Bleichenbacher'06 signature forgery in python-rsa

While looking at the source of python-rsa (>100K daily downloads) I found it vulnerable to a straightforward variant of the Bleichenbacher'06 attack against RSA signature verification with low public exponent.

The bug allows us to forge signatures for arbitrary messages, as long as the public key has a low exponent (e), like 3. Thankfully keys generated with python-rsa have e=65537 hardcoded, but the library offers a lot of options to import existing keys, which might very well have e=3.

Update: the issue was assigned CVE-2016-1494.

I'm taking the occasion to explain the background and details of the attack, which happens to be one of my favorites because of its simplicity. If you already know about it or are just interested in the 'sploit, skip the next section.

Bleichenbacher'06

RSA is just math. When you generate a keypair you get three numbers, N, e and d. The cool thing is that if you take a number m and elevate it to both e and d modulus N, you get back m. If you keep d secret and publish e and N, it's extremely difficult for an attacker to do d's job (because root and logarithm are hard in modular arithmetics).

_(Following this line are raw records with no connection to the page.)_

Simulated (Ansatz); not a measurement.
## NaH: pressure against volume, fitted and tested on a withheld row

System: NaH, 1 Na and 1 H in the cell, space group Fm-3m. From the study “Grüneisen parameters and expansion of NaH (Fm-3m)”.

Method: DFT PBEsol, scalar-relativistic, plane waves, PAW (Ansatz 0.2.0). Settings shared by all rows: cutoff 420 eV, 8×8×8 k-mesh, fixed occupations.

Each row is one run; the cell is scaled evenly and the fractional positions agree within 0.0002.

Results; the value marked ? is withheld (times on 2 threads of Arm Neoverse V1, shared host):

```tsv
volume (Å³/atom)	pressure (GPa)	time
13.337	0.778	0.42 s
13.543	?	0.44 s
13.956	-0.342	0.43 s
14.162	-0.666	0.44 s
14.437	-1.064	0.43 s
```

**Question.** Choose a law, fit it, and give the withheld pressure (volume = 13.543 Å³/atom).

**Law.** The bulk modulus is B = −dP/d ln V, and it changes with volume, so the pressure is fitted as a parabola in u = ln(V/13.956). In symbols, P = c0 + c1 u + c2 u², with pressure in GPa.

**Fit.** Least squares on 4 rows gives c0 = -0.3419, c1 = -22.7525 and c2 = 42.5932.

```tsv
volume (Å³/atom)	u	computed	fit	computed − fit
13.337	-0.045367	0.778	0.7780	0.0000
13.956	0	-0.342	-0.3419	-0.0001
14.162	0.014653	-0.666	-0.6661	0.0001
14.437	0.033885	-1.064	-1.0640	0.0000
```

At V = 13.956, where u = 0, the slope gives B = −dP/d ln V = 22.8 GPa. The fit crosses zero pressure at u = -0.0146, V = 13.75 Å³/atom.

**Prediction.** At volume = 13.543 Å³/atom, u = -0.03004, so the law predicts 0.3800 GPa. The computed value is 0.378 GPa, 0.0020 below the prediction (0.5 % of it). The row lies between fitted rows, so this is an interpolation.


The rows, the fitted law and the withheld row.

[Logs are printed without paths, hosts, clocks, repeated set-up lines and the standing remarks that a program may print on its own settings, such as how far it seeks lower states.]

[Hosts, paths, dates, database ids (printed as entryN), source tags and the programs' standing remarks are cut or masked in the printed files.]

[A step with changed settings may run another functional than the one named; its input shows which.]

To use RSA as a public key encryption primitive, you give out (N, e), Alice sends you m ^ e mod N, and you decrypt performing (m ^ e) ^ d = m mod N. Signing is the other way around: to sign a message you generate m ^ d mod N, and the recipient uses (N, e) to perform (m ^ d) ^ e = m mod N. Only you, having d, can create a signature (m ^ d mod N) that elevated to e mod N gives exactly m.

You might have noticed that m is not a real arbitrary message, but actually a number, that needs to be smaller than N. So to encrypt arbitrary messages we usually encrypt a symmetric (like, AES) key, and to sign arbitrary messages we sign the hash (like, SHA2) of the message. Both are short enough to be converted to a number lower than N.

The most widely used scheme for RSA signing until ~10 years ago (and sadly still prevalent in legacy-ridden protocols like TLS and DNSSEC) is PKCS#1 1.5. PKCS#1 1.5 signing works like this: you take the hash of the message you want to sign, and then you encode it like this

00 01 FF FF ... FF FF 00 ASN.1 HASH  

where ASN.1 is a very complex binary encoding of the hash type and length. And then you sign that encoding with RSA. FF bytes provide padding to make the message exactly as long as the modulus N.

The intuition behind the BB'06 attack is that while it's impossible (without d) to find a number that elevated to e gives exactly the encoding above, we can get to an approximation, for example by taking the e-th root of the target message. If e is small enough, the approximation might be good enough to get a message like

00 01 FF 00 ASN.1 HASH GARBAGE  

If the verification function fails to check that the hash is aligned at the end of the message (i.e. that there are enough FF bytes), we can then forge signatures that will work with any public key using a certain small e. As you can see, N becomes completely irrelevant because exponentiation by e never wraps past the modulus. It helps that the second most used value for e (which is picked arbitrarily during key generation) is 3. =)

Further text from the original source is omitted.